Wave Modeling and Propagation in Aerospace Structures

Abstract

Guided wave-based nondestructive evaluation (NDE)/structural health monitoring (SHM) methods have been developed in an effort to examine integrity and predict remaining useful life of structural systems through the detection of existing damage. If damage is to be effectively and accurately detected, a strong and deep understanding of wave propagation in structures must be developed. Complexities associated with guided waves interacting with structural boundaries, transducers, and various damage scenarios must be considered. The problem, therefore, requires tools more powerful and flexible than analytic methods. Rapid advances in computational resources enable the ability to perform elaborate numerical simulations. Numerical methods allow for a practical solution of wave propagation problems that are close to realistic scenarios and within a prescribed accuracy. However, the state of the art in numerical simulation is mostly limited to finite element analyses that are either unable to handle the fine spatial-temporal resolutions required by guided-wave simulation, or are computationally inefficient. The finite difference-based Local Interaction Simulation Approach (LISA) offers an effective solution by exploiting the massive parallelization capabilities of the algorithm and the capability to incorporate sophisticated local mechanisms that allow for the coupled modeling of transducers and damage.

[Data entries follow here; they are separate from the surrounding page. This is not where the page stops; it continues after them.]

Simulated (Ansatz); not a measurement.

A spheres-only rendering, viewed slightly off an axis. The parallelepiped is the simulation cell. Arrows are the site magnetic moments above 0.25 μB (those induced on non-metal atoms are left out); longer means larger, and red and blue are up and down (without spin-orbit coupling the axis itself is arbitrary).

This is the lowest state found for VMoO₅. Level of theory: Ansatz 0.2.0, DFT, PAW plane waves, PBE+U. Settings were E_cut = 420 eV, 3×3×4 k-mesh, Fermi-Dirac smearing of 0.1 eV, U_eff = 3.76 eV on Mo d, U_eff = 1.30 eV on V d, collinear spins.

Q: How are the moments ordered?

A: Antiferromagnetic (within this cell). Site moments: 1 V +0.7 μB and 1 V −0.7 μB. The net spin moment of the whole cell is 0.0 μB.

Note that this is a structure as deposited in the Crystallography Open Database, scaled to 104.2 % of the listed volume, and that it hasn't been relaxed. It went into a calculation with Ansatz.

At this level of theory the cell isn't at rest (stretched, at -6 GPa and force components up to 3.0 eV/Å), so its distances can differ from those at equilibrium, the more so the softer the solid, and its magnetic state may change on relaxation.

This dissertation presents the developments of the multi-GPU enabled UM-LISA numerical framework for guided-wave modeling and propagation simulation and several applications in SHM and elastic metamaterials. The coupled piezoelectric-mechanical physics is considered and the derivation of the LISA formulation is presented. Multiple formulation features are developed and numerically implemented that enable versatile simulation of wave propagation in finite damped mediums with various damage scenarios. The features and enhancements achieved in the framework include:

1. the development of conventional and hybrid non-reflective boundary (NRB) techniques with non-uniform grids to reduce wave reflections from structural boundaries and minimize model dimensions to achieve efficient simulation;

2. the development of piezoelectric coupled elastodynamic formulation in both 2-D and 3-D UM-LISA, considering anisotropic material properties and providing an accurate mechanism of modeling wave generation;

3. the implementation of linear and nonlinear damage modeling strategies in UM-LISA for capturing various complex wave-damage interactions;

4. the implementation of a selection of time integration schemes, including central finite difference, low-storage Runge-Kutta and generalized-alpha schemes, extending the numerical accuracy and stability of UM-LISA;

5. the implementation of UM-LISA on a multi-GPU environment through the Compute Unified Device Architecture (CUDA) parallel programming model for faster computations.

The new UM-LISA is then exercised in several problems that demonstrate its versatility and power. These applications include the characterization of fatigue damage in aluminum plates, the investigation of wave fields generated by phased arrays of d31-type and d36-type piezoelectric wafers, and the performance characterization of 3-D printed functionally graded acoustic black hole structures, as well as the modeling of wave propagation in composite plates with delamination. Validation experiments are also conducted and compared with numerical simulations. The agreement between simulation results and experiments demonstrates the effectiveness of utilizing numerical simulation for the investigation of wave propagation in SHM and elastic metamaterial applications.